Groenewegen, Viviani and Ewan are obvious contenders on this sprinter's stage, writes Jack Houghton, but what will they have left after the Pyrenees?
"Although seemingly flat, there is an uncategorised climb 17km out from the finish. This is a potential soloist's dream..."
What's the stage like?
On the face of it, a short stage (at only 177km) that should provide sprinters with their last chance of glory before they get to wrap up the Tour on the Champs-Élysées in Paris on Sunday.
It only has one categorised climb, coming midway through the stage, and the final kilometres are slightly downhill.
However, there are a couple of potential complications. First, at the time of writing, the forecast is for mild southerly winds, but if these pick up, there is the possibility of seeing breaks in the peloton again, as we saw on Stage 10.
Second, although seemingly flat, there is an uncategorised climb 17km out from the finish. This is a potential soloist's dream, who might make a bid for individual glory over the top. At the very least, it's a point where anyone who has designs on contesting the final sprint will need to be wary of getting detached.

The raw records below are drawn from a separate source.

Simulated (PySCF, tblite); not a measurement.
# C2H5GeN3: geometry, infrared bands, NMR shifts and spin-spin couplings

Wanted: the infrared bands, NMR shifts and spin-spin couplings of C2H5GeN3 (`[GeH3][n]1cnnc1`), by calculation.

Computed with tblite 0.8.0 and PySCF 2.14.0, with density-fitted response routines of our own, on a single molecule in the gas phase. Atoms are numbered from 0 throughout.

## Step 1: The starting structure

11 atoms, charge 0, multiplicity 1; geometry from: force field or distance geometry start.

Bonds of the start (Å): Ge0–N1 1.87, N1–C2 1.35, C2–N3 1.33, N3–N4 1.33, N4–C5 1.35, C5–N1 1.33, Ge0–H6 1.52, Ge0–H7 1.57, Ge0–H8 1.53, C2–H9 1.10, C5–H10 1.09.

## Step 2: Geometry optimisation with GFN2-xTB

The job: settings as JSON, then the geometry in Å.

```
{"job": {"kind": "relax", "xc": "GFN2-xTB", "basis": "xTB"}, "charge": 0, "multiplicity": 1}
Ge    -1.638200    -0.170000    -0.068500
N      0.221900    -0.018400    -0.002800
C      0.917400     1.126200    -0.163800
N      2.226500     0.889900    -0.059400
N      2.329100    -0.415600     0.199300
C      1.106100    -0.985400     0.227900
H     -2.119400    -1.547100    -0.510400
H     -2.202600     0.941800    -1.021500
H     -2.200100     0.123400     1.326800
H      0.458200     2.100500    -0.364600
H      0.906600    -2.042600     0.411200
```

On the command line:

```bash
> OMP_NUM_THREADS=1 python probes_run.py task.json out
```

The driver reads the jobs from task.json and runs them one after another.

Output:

In the rolling tourist-board infomercial that is the tour de France, this stage will see the peloton cross the Roman aqueduct, the Pont du Gard, which has been closed to traffic for 20 years.
Who are the favourites?
The three best sprinters in the race have been Dylan Groenewegen ([2.88]), Caleb Ewan ([4.00]) and Elia Viviani ([5.50]), and the obvious call is to focus on this trio as the most likely stage winners.
There is a danger in assuming that form from the start of the Tour will easily translate at this late stage, though. Riders have now traversed three mountain ranges, and this stage may be as much about which of the trio has best survived life in the grupetto and have something left to give.
It's also worth bearing in mind that Groenewegen and Viviani are both in teams with GC ambitions, so it's likely that their sprint trains will be diminished, as riders are saved to marshal Steven Kruijswijk and Julian Alaphilippe through the punishing alpine stages to come.
Caleb Ewan is therefore favoured from this trio.
Who are the most likely outsiders?
In the event of crosswinds, or the split loyalties of the sprint teams meaning a breakaway is allowed too much of an advantage, it is possible that we'll see a surprise winner here.
It's also worth keeping an eye on the puncheurs - Greg van Avermaet, Peter Sagan and Michael Matthews - who could use that final uncategorised climb to catapult themselves to a solo win.
Most likely, though, is that a sprinter will take this, and the value bet is Alexander Kristoff at around [18.00]. He seems to cope best with the cumulative fatigue of a three-week Tour, often having his best results in the closing days. He won in Nimes in 2014 late on, and picked up the final sprint in Paris last year.
What effect will the stage have on the overall markets?
If the crosswinds are a factor, we could see gaps among the Yellow Jersey contenders as we did on Stage 10. However, it's more likely that - crashes aside - this will be a quiet day in the GC as riders ready themselves for the Alps to come.
In the Points Competition, expect Peter Sagan to put the contest mathematically out of reach for the other riders by placing highly in the intermediate and final sprints.